Answer to the Question 11/98

BOUNCING BRICK

The question was:

A heavy brick is falling from a height of 1 meter, hits a tennis ball and jumps back to the height of (almost) 1 meter. (We assume that the mass of the tennis ball is negligible compared to the mass of the brick. The collision with the ball is assumed to be elastic, i.e. there is no energy loss.) To what height will the tennis ball jump?






(2/1999) The problem has been solved correctly by William Chess (e-mail chess@kennett.net), by Eitan Federovsky (e-mail eitan@peach-networks.com), by Bill Bruml (e-mail bruml@alum.mit.edu), by Age Sjastad (e-mail asj@hials.no), and by Javier Groshaus (e-mail jgros@techunix.technion.ac.il) M.Sc. student from Technion (Haifa, Israel).


The answer: The tennis ball will jump to the height of 1/4 meter.

The solution:

The brick will fall and strike the tennis ball, which will compress symmetrically and then return to its original shape. During this compression, the center of mass of the tennis ball moves exactly half the distance that the topmost point of tennis ball moves (the point first contacted by the brick). Since the distances moved by these two points on the ball occur during the same time period, the velocity of the center of mass of the ball is exactly one-half the velocity of the top of the ball. During the rebound, at the moment the tennis ball returns to its original shape, the brick (and the top of the tennis ball) will have reached its maximum upward velocity, which, according to the problem statement, is sufficient to propel the brick to a maximum height of almost 1 m. Since the maximum height of a projectile is proportional to the square of the vertical component of its initial velocity (H=v2/(2g)), and since the center of mass of the tennis ball was moving at one-half the velocity of the brick at the moment of restoration, the tennis ball will reach a maximum height equal to one-quarter of the maximum height of the brick.

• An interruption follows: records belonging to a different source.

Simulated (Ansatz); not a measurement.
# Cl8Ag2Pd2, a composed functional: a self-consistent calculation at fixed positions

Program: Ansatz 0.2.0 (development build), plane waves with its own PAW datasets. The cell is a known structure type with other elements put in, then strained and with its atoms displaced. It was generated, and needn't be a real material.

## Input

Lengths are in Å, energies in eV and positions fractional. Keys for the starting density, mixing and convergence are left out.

(11/2000) A very interesting and important remark has been made by Bill Unruh (e-mail unruh@physics.ubc.ca). He noticed that, although it is claimed that everything in the problem is elastic, the solution does not seem to be reversible in time: Consider the brick at the lower-most point with the ball maximally compressed. We claimed that if the time "runs forward" then both the brick and the ball will jump. However, if we "run the time backward" then the brick returns its it original position, while the ball is still on the ground. So the solution is not "time reversible". (Actually the time reversibility should be slightly more complicated, since there is a third body ("the ground") involved. However, the conclusion regarding ireversibility is not changed.) Obviously, both the formulation of the problem and its solution neglected many things; some of them are more important, while the others are negligible. E.g., the fact that the "sound" or compression wave in the ball propagates at a finite speed seems to be not particularly relevant, provided this speed is much larger than the velocity of the brick. However, certain "inelastic" aspects may be important. We welcome a more detailed analysis of the interaction between the ball and the brick.